A harder case to prove is Democratic accusations that Russia carried out the DNC hack in order to advance the candidacy of Republican nominee Donald Trump.

“What the experts said when this breach initially happened at the DNC was that they believed it was Russian state actors who took these emails,” Clinton campaign manager Robby Mook said on Monday.

“What further experts are saying is that then, because they possessed those emails, that Russian state actors were feeding the email to hackers for the purpose of helping Donald Trump,” he claimed.

While forensic evidence will likely prove conclusively whether the hack originated in Russia, it may be impossible to clearly establish Putin’s own complicity in the operation, or the motivations of the Russian government.

The FBI confirmed Monday that it was investigating a hack into the DNC. U.S. officials suspect the intrusion was a Russian cyber hack, though the State Department said it was important for the investigation to run its course before making any determinations. But private-sector cyber security investigators hired by the DNC concluded that hackers working for the Russian government were behind the year-long breach of the committee.

Putin the super PAC?

But Putin’s behavior since returning to power in the Kremlin — after being the silent hand behind former president Dmitry Medvedev for the preceding four years — lend credence to the idea that Russia is attempting to play politics in the U.S.

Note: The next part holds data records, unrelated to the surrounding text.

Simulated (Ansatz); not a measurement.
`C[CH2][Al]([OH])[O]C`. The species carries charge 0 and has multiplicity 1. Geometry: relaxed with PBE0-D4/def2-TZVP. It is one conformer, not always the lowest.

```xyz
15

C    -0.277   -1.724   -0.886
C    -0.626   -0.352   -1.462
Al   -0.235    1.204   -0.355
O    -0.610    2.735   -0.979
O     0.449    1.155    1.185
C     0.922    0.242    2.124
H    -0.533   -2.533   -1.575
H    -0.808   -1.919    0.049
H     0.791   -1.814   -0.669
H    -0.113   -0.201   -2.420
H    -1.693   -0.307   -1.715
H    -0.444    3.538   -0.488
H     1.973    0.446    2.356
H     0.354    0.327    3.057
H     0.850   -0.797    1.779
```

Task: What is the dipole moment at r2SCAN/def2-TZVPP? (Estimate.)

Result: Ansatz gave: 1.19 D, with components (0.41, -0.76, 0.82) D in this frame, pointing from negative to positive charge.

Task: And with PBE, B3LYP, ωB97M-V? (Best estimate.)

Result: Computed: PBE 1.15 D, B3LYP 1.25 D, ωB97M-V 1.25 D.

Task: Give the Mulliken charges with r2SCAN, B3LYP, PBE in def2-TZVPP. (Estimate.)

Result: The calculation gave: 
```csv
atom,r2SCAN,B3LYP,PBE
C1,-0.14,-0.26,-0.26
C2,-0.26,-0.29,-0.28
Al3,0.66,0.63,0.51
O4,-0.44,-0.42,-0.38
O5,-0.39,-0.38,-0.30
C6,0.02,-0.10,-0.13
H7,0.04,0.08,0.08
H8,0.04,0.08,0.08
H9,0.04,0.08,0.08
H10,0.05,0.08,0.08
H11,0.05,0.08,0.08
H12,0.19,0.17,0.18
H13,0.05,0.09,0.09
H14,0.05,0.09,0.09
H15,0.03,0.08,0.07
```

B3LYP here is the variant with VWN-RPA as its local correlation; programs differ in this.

The Russian president has made no secret of his desire to weaken the West, his belief that the U.S. and its European allies have conspired against Russian interests in Georgia, Ukraine, Libya and Syria, and sees a restoration of Russian global prestige at the expense of the West as paramount.

Undercutting America’s political system and thereby impeaching its ability to judge others would further that goal in Russian eyes.

“It is very consistent with a Russian approach,” said Fiona Hill of the Brookings Institution, who co-authored the book “Mr. Putin: Operative in the Kremlin.”

“The whole purpose of Russian propaganda is to show that the U.S. and U.S. politics is filled with hubris and hypocrisy and to show it is not better than anyone else,” Hill said. “Putin operates like a super PAC, taking advantage of opportunities for negative campaigning. The purpose is to show that the U.S. has no moral authority.”

Putin’s beef with Clinton

Putin also has a personal reason that he could want to intervene in America’s democracy: He’s convinced the U.S. orchestrated its own covert campaign against him that threatened his rule, and he has a personal grudge against Clinton as well.

Putin, while serving as prime minister, forcibly denounced the then-U.S. secretary of state in 2011, saying she had condemned Russia’s parliamentary elections as fraudulent before she had evidence and directly incited anti-government protests.

The U.S. government dismissed the claims as absurd at the time.

But people who have studied Putin closely suggest that the episode further cemented the Russian leader’s conspiratorial mindset and a worldview framed by his experience as a KGB officer when the Soviet Union crumbled.

“In 2011 and 2012, Putin literally thought that the U.S. was orchestrating a color revolution in the streets against him,” said Rojansky. “He thought there was an intelligence operation against him. He could smell it.”

Washington has rejected such claims, but the reality looks different from the Kremlin’s point of view.

Former ambassador: I’m appalled

President Barack Obama’s one-time ambassador to Moscow, Michael McFaul, was a renowned expert on the democratization of Eastern Europe. He also conducted meetings with Russian opposition figures — standard practice for a U.S. diplomat overseas but one that sparked suspicion in Moscow.

McFaul, who endured a campaign of intimidation by Russian security services while in Moscow, added credence Sunday to the idea that Russian was behind the DNC hack.

“As U.S. voter, I’m appalled by Russian meddling, want it investigated & stopped. As long-time analyst of Russia, Im (sic) impressed; they’re good,” McFaul tweeted.

McFaul was also an architect of the “reset” of relations with Russia early in the Obama administration when he was a National Security Council official. It prioritized relations with new Russian President Dmitry Medvedev. Some analysts believe that bypassing Putin at the time may have deepened his paranoia about U.S. intentions.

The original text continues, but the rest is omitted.